Wednesday, May 14, 2014

Jack's Wife

There are three titles for the third movie directed by George Romero. It was filmed as Jack's Wife, re-titled as Hungry Wives when it came out in 1972, and renamed yet again to Season of the Witch when it received a re-release in the early 80s to cash in on Romero's success with Dawn of the Dead and Creepshow. Personally, I prefer Jack's Wife; Hungry Wives sounds like a porno while Season of the Witch promises much more horror than the film intends on delivering.

Jack's Wife shares a kinship with two other Romero movies: Martin and Bruiser. Martin is the story of a young man who may or may not be a vampire. Bruiser is the story of a man whose face may or may not have been replaced by a featureless white mask. Jack's Wife is the story of a woman who may or may not be a witch. All three of these films are about individual identity and the social forces that shape a person's reality. In the case of Jack's Wife, those themes center on middle class suburbia and the then-burgeoning feminist movement.

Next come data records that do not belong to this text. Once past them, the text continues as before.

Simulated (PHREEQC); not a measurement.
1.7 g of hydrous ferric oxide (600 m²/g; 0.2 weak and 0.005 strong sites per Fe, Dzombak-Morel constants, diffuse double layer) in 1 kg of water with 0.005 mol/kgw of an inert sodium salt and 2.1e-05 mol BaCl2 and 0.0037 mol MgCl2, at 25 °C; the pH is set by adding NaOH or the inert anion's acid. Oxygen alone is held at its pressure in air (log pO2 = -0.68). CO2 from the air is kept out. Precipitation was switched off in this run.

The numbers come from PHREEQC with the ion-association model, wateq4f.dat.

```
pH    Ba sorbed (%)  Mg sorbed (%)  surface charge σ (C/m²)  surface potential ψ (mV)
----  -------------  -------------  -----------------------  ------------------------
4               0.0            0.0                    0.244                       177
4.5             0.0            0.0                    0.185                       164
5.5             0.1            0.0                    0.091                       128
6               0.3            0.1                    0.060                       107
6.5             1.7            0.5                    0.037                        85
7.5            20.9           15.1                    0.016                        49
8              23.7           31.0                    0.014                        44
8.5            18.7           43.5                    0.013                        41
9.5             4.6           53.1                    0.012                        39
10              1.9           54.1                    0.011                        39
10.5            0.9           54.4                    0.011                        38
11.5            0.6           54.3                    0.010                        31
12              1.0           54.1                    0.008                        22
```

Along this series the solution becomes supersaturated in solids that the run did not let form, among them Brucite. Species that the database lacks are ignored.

Joan Mitchell (Jan White) is a bored, unhappy suburban housewife. Her husband Jack (Bill Thunhurst) pretty much ignores her since he's always away on business trips, her daughter Nikki (Joedda McClain) doesn't have much use for her, and Joan is plagued by bad dreams that symbolize aspects of her unfulfilling life (in one, her husband leaves her in a dog kennel. Subtle, huh?). At a party, she becomes intrigued when she learns a neighborhood woman is a practicing witch. Soon after, Joan starts to explore witchcraft herself and for the first time in a long while, finds purpose and fulfillment, but the line between fantasy and reality begins to blur as Joan's nightmares become haunted by a mysterious masked figure.

Jack's Wife is a fascinating movie to discuss and analyze from a character and narrative perspective. More melodrama than horror, the film is an examination of how Joan feels unfulfilled and how she tries to find something to give her meaning, and that something just happens to be witchcraft. Her identity is tied to being a wife and mother, and with neither husband nor daughter offering her validation in either role, Joan finds something else to define her and give her purpose. With the witchcraft comes that direction and a new sense of freedom.

The horror elements of the movie are rather minimal. The nightmares are freaky, but most of the time, we follow Joan and explore her life and all the different ways she feels stifled. It's a rather talky picture, with Joan and company often sitting around and talking in static living rooms over drinks. If you expect Joan to don a witch's cap and ride a broom, you're in the wrong movie (for an example of a ghoulish witch, watch the Romero-scripted pilot for Tales from the Darkside, "Trick or Treat).

Whether Joan actually performs any real magic or is in touch with the supernatural is up for debate. For example, she casts a spell to seduce her daughter's college professor boyfriend (Raymond Laine); it doesn't seem to work, so she calls him on the phone, and he comes right over. Would he have come over anyway? It's possible the spell might have played a part or perhaps it just gave Joan the confidence to approach him. Hard to say. If it is just the power of the suggestion, that doesn't explain some dreams that seem to predict the future.

Romero also has some sly fun mixing the gothic and the mundane.  Sure, we get the candles and the pricked fingers and the arcane rituals, but they're conducted in banal middle-class houses. When Joan goes shopping for witches supplies, she pays with a credit card, and the real idea of black magic is treated by most of the characters as something of the latest counter-cultural fad. Joan even buys a primer for how to be witch, and instead of being some ancient tome, it's like any other book, available at the local book store.

Narrative-wise and character-wise, Jack's Wife is rich. From a visual and filmmaking standpoint, unfortunately, it's crude and amateurish. It's drab to look at. The pace drags, many scenes go on too long, and the editing is haphazard and jarring; there are very few establishing shots when a scene begins to acclimate the viewer, and the transitions between scenes are mostly nonexistent. This is particularly a problem with the dream sequences; they don't feel weird enough. In Martin, Romero intercut black-and-white period footage to suggest either twisted fantasies or memories of the main character  as he stalked his victims, as well as a dream-like, disembodied voice calling to him, but here, there's nothing that sophisticated. The entire technique of the movie just feels crude.

As much as I enjoy talking about Jack's Wife, I have to admit it is something of a chore to sit through. If you're a Romero completist, there's much to recognize and discuss, but it didn't leave me moved in any particular way and is kind of dull. Romero has said in interviews it's the one movie of his he'd like to remake, and maybe that's not such a bad idea. Maybe with the experience he's gained since then, he could conjure up something truly special.